Molecule Search Page
The Molecule Search page provides the ability to search using similarity in two or three dimensions; with substructures; using matches with search terms; and by molecule title.
Molecule Search supersedes functionality that was previously provided by the OpenEye MaaS and FastROCS web services. Users have the option to send a molecule directly from the spreadsheet on the 3D or Analyze pages in the Orion user interface to the Molecule Search page. In addition, results can be stored in files or datasets for use in other Orion operations.
For a basic demonstration of the Molecule Search capability, please see the following video.

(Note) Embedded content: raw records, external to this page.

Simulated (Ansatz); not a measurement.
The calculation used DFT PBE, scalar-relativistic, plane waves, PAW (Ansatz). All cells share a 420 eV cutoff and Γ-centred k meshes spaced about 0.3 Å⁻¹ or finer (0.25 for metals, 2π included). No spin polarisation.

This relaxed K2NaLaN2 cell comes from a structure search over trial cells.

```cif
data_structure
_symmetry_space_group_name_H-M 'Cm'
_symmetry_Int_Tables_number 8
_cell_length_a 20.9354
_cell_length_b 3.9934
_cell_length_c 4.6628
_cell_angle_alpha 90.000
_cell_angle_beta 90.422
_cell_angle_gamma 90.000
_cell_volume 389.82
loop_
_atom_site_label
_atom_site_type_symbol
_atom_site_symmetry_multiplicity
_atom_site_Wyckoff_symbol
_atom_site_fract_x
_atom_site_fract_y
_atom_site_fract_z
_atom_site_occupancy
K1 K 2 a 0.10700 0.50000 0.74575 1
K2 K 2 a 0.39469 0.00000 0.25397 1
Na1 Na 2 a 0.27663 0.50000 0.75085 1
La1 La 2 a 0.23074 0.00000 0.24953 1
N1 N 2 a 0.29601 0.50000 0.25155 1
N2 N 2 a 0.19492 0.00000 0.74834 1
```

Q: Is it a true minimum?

There are several ways to add a query for search. You can sketch a molecule; paste a query using a SMILES, MOL, or SDF file; or search by title. Orion users can also send a molecule from the Analyze page or the 3D page by selecting the molecule, right-clicking, and choosing “Send to Molecule Search - Beta.” The Sketcher allows you to sketch a molecule using the tools in the left-hand toolbar. The primary tools are defined in
Table 1. The Sketcher is available on the Molecule Search page, on the Data page (choose Sketch under the “Add Data” button),
and as an input option for certain floes (such as the Generative Structure - Site Selection Floe). Table 1. Primary tools shown in the Sketcher. Symbol Tool Application Bonds Bond options Rings Ring options Templates Atoms Common atoms, generic R groups, and less common elements (via periodic table) Chain Create a chain of desired length Delete Delete part of a structure Clean up molecule geometry Show the structure with proper geometry Clear structure Delete entire structure Pan Move structure within Sketcher window The Sketcher tools have several levels. Most are accessed directly from the toolbar or from drop-down menus under certain
building tools. In the toolbar for these tools, click on the caret to reveal the options. You can hover over these
additional choices for identification of the tool. More tools can be accessed with a right-click on an atom in the Sketcher window. The Bonds tool allows you to choose the type of bond. The wavy bond indicates undefined R/S stereochemistry, and the
double either bond indicates unspecified E/Z double bond stereochemistry. Under the Templates tool, you can select from a variety of predefined functional groups, protecting groups, rings, amino
acids, and chains. User-defined templates can also be constructed. To do this, build the desired molecular structure in
the 2D Sketcher and select the plus sign under ‘My Templates.’ Name the template in the pop-up screen. It will now appear
as a choice in ‘My Templates.’ To delete a template, click the red X in the upper corner of its selection box. The Atoms tool allows you to add common atoms, generic R groups, and less common elements (via a periodic table). When sketching a molecule, an atom center will turn red if it has more than the allowed number of bonds. A pink dot on an
atom indicates that it is a stereocenter. The entire molecule or part of a molecule may be copied for use outside of Orion. For a portion of the molecule, first
highlight the desired part. The selection can be copied as a SMILES
or MOL file by right-clicking within the selection box (do not directly click an atom), clicking the “Copy” box, and selecting
SMILES or MOL. Alternatively, to copy an entire molecule, right-click anywhere in the Sketcher window or simply on a bond,
then click the “Copy” box and select MOL or SMILES. The SMILES or MOL file for the selected portion will be in your computer’s
clipboard, ready to be pasted and used elsewhere. Right-clicking on an atom in a structure gives two options: elements and R-groups. The following video shows some useful Sketcher shortcuts. The 3D panel in the Sketcher offers the ability to designate atoms, bonds, rings, and other structural components for search.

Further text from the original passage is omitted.